GB1594545A - Method of producing aritcles from melts of crystallizable polymers - Google Patents

Description

(54) METHOD OF PRODUCING ARTICLES FROM MELTS OF CRYSTALLIZABLE POLYMERS (71) We, INSTITUT VYSOKO MOLEKULYARNYKH SOEDINENY AKEDEMII NAUK SSSR, Bolshoi prospekt, 31, Leningrad, Union of Soviet Socialist Republics, a State Enterprise organised and existing under the laws of the U.S.S.R., do hereby declare the invention, for which we pray that a patent may be granted to us, and the method by which it is to be performed, to be particularly described in and by the following statement:- The present invention relates to methods of producing articles from polymers and more particularly to a method of producing articles from melts of crystallizable polymers.

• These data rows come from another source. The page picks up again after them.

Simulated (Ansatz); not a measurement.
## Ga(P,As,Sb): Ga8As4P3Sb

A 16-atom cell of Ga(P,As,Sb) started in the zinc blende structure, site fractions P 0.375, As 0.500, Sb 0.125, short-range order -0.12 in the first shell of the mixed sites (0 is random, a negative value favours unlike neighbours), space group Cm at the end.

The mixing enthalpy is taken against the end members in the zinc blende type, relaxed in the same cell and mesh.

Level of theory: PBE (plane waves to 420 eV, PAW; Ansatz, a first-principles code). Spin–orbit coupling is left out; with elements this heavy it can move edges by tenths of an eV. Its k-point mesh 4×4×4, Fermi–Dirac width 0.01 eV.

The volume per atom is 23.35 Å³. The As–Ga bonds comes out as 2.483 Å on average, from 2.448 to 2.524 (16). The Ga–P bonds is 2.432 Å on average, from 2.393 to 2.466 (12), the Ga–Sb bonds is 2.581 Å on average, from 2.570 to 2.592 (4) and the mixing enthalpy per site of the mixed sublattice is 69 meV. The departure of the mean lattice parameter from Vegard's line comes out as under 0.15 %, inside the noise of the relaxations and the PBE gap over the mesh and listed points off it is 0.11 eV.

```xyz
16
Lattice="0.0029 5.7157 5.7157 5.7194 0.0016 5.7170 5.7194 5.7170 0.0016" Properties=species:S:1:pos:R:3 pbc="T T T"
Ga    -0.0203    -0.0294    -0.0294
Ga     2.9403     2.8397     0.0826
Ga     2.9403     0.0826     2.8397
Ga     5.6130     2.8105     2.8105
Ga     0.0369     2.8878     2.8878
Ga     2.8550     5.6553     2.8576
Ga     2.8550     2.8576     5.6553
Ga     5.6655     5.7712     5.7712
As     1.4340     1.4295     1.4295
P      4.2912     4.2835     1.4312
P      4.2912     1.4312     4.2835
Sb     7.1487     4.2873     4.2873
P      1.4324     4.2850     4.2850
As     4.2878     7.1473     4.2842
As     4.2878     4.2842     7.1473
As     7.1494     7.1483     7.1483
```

It is most expedient to use the present invention for producing articles from polyolefins, for example, from high-density polyethylenes and polypropylenes.

Known in the art are methods of producing articles from melts of crystallizable polymers (see Japanese Patent No. 28979, cl. DOlif of 23.08.71) by extruding the polymer melt through a spinneret with subsequent solidification and drawing thereof.

It is known that industrial methods of producing polymer articles are based on the crystallization process. The structure of the polymer being crystallized determines the strength and other properties of a readymade article.

Crystallization of polymers from the melt without an external action is accompanied, as a rule, by the folding of the macromolecular chains which are twisted in the melt and form coils. The structure of the article obtained is a set of folded crystals connected with one another by separate chains which pass from one crystal to another and take up the main load in use of the article. These are so-called stressed chains (bonds). Mechanical and, in particular, tensile properties of the polymer article in this case are completely determined by the number of the bonds (per unit of the cross section surface area).

To improve the above-cited properties of the articles, the polymers are subjected to drawing. When the articles are prepared by the known method, drawing is performed in two stages: first, when the polymer is extruded through a spinneret and, second, after the polymer is solidified. In the first stage the melt, which is in a viscous-flow state, is subjected to some drawing (spinneret drawing). In this case spinneret drawing is limited because of the viscousflow state of the polymer (due to high overheating with respect to the crystallization point). Therefore, deformation of the coils of twisted macromolecules does not attain values sufficient for straightening of the macromolecules. Due to the high mobility of the macromolecules in the overheated melt, drawing only accelerates slipping of the macromolecule coils with respect to one another. This is accompanied by unfolding of the coils, and during subsequent solidification of such deformed melt, the number of chains connecting separate crystals decreases. As a result, with an increasing degree of spinneret drawing, the properties of the article produced deteriorate.

The next stage of drawing is performed after solidification of the polymer with or without heating. This makes it possible to improve somewhat the mechanical characteristics, i.e. to increase the strength and elasticity modulus with a simultaneously reduction in elongation.

But, nevertheless, the articles (fibres, films) obtained by the known method do not possess sufficiently low elongation and high Young's modulus and strength, which limits their application in industry and shortens the service-life especially in such branches as the tyre industry, production of fibrous plastics, etc.

It is an object of the invention to eliminate the above disadvantages.

The principal object of the invention is to provide a method of manufacturing articles from melts of crystallizable polymers, which will increase the strength of the articles and their Young's modulus and decrease elongation.

This object is accomplished by providing a method of producing articles from melts of crystallizable polymers comprising extruding a polymer melt through a spinneret so that extruded melt flows from the spinneret, decelerating the extruded melt at a location adjacent to the spinneret so that the decelerated extruded melt flows from said location, and effecting drawing of the decelerated extruded melt within a treating zone whereof the temperature is in the range between the crystallization temperature of the polymer and 50"C below same, to effect solidification of the decelerated extruded melt.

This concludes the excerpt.